Notice that the parameter doesn't use BCSTR because both the string and the pointer are modifiable. In itself the prototype doesn't turn a reference BSTR into an in/out BSTR. You do that with the following ODL statement:

void WINAPI TakeThisStringAndGiveMeAnother([in, out] BSTR * pbsInOut);

The [in, out] attribute tells MKTYPLIB to compile type information indicating that the string will have a valid value on input, but that you can modify that value and return something else if you want. For example, your function might do something like this:

// Copy input string.
bsNew = SysAllocString(*pbsInOut);

// Replace input with different output.
f = SysReAllocString(pbsInOut, L"Take me home");

// Use the copied string for something else.

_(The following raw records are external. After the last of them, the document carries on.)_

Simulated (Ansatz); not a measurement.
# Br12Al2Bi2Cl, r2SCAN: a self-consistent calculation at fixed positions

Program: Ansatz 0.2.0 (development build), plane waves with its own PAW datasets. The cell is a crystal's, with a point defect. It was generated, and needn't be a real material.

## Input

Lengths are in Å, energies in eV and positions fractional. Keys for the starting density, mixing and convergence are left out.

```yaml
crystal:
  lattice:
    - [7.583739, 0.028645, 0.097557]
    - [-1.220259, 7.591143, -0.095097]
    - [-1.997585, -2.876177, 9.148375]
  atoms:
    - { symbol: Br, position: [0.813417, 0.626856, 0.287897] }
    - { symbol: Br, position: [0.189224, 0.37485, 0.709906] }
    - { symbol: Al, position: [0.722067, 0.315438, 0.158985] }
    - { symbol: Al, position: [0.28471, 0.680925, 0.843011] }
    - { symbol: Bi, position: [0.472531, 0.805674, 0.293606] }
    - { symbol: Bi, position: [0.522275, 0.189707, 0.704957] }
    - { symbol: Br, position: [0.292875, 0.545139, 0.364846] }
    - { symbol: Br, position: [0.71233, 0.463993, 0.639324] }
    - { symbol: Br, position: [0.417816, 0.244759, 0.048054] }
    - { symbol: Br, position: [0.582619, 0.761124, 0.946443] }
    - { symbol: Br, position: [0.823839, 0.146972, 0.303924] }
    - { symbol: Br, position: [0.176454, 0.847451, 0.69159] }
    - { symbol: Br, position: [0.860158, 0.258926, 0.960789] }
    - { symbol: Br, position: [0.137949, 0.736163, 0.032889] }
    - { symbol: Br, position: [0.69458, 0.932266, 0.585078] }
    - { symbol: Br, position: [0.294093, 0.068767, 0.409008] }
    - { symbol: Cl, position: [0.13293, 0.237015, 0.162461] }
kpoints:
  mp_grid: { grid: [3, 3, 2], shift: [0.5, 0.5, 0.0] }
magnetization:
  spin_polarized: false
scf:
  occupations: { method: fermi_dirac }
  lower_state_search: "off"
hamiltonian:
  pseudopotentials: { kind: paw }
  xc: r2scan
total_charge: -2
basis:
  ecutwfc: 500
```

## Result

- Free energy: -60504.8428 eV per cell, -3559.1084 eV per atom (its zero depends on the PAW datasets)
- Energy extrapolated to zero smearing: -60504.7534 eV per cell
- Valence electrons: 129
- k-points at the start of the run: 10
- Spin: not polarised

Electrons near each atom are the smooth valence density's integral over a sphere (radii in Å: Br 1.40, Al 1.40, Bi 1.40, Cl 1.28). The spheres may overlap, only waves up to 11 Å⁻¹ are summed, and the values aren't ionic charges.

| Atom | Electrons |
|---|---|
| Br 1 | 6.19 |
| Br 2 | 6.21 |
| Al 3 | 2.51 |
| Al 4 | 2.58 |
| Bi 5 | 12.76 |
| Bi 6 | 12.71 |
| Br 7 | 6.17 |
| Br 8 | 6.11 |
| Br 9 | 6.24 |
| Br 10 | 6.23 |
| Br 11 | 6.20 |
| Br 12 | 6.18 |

Rule 6: You must create any BSTR passed to you by reference as an out string. The string parameter you receive isn't really a string-it's a placeholder. The caller expects you to assign an allocated string to the unallocated pointer, and you'd better do it. Otherwise the caller will probably crash when it tries to perform string operations on the uninitialized pointer. The prototype for an out parameter looks the same as one for an in/out parameter, but the ODL statement is different:

void WINAPI TakeNothingAndGiveMeAString([out] BSTR * pbsOut);

The [out] attribute tells MKTYPLIB to compile type information indicating that the string has no valid input but expects valid output. A container such as Visual Basic will see this attribute and will free any string assigned to the passed variable before calling your function. After the return the container will assume the variable is valid. For example, you might do something like this:

// Allocate an output string.
*pbsOut = SysAllocString(L"As you like it");

Rule 7: You must create a BSTR in order to return it. A string returned by a function is different from any other string. You can't just take a string parameter passed to you, modify the contents, and return it. If you did, you'd have two string variables referring to the same memory location, and unpleasant things would happen when different parts of the client code tried to modify them. So if you want to return a modified string, you allocate a copy, modify the copy, and return it. You prototype a returned BSTR like this:

BSTR DLLAPI TransformThisString(BCSTR bsIn);

The ODL version looks like this:

BSTR WINAPI TransformThisString([in] BSTR bsIn);

You might code it like this:

// Make a new copy.
BSTR bsRet = SysAllocString(bsIn);

// Transform copy (uppercase it).

// Return copy.
return bsRet;

Rule 8: A null pointer is the same as an empty string to a BSTR. Experienced C++ programmers will find this concept startling because it certainly C++ isn't true of normal C++ strings. An empty BSTR is a pointer to a zero-length string. It has a single null character to the right of the address being pointed to, and a long integer containing zero to the left. A null BSTR is a null pointer pointing to nothing. There can't be any characters to the right of nothing, and there can't be any length to the left of nothing. Nevertheless, a null pointer is considered to have a length of zero (that's what SysStringLen returns).